In tone, style and reach-for-the-stars urgency, Granholm’s State of the State felt a lot like her appearance last Nov. 1, when she stepped into the bright lights at Joe Louis Arena, joining Al Sharpton, Stevie Wonder and John Kerry for one of the last big campaign rallies of the 2004 presidential race. As usual, when she stood before a crowd, Granholm looked radiant and comfortable. And why not? Before her were thousands of cheering Detroit residents, a sampling of her liberal southeast Michigan base, one of the most consistent Democratic strongholds in the country. They were the very same voters who had swept Granholm to victory in 2002, and for a decade had delivered the state for Bill Clinton and Al Gore too.
The plain truth was that on Nov. 1, 2004, few elected leaders in America were on a roll quite like Michigan’s glamorous governor. In her appearances with Kerry on the campaign trail, Granholm had turned the state’s stunning job losses – more than 300,000 jobs disappeared since 2000 – into a problem for George Bush. Her own public opinion ratings consistently topped 65 percent. Kerry was counting on Granholm to deliver him Michigan and the presidency. The electoral math that would put Kerry in the White House could also make it much, much easier for Granholm to ask for and get the billions of dollars in federal grants, loans and other assistance she needed to accelerate her novel job development strategy.
Granholm’s remarks at Joe Louis Arena reflected that sense of triumph. “To all Republicans, independents and undecided voters, if you are sick of deficits as far as the eye can see, you need to vote for a change in direction,” she said to a surge of cheers. “If you are tired of partisanship over patriotism, you need to vote for a change in direction. We’re on the cusp, on the brink, of enormous change in this country.”
Shifting grounds
To be sure, Nov. 2 changed America and Michigan, but not nearly in the way that Granholm hoped. She, indeed, did put Michigan in Kerry’s column, but the margin of victory indicated Democrats were losing ground. Kerry won just 15 of the state’s 83 counties, seven less than Al Gore did in 2000, and 10 less than Granholm herself won in 2002. Kerry’s winning margin — 165,000 votes — was 52,000 less than Gore’s 2000 margin.

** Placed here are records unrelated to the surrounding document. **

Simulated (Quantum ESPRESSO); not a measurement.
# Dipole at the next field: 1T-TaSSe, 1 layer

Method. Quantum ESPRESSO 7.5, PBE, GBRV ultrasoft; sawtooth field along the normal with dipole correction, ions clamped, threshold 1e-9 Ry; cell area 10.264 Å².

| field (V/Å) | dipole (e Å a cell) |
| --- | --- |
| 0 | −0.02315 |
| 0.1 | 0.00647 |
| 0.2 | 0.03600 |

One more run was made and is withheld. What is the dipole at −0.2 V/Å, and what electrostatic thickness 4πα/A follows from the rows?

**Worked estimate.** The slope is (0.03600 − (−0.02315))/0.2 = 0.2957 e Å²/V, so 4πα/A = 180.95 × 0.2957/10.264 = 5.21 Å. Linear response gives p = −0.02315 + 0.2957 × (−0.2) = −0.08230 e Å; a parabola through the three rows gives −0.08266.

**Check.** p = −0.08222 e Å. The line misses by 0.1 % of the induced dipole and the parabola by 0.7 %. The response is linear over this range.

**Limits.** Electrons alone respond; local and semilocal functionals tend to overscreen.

Granholm’s work on behalf of state Democrats also helped the party gain five seats in the state House. But Republicans still have a 58-52 state House majority, and they went on to elect a young Oakland County ideologue, Craig DeRoche, who has made his top priority attacking the governor and accelerating the suburban sprawl that Granholm says is sucking the life out of Detroit and its inner suburbs.
The other results from Granholm’s Election Day were even more distracting. A ballot initiative to establish a constitutional ban on gay marriage, which she aggressively opposed, passed easily. Even Wayne County, her base, overwhelmingly approved the ban.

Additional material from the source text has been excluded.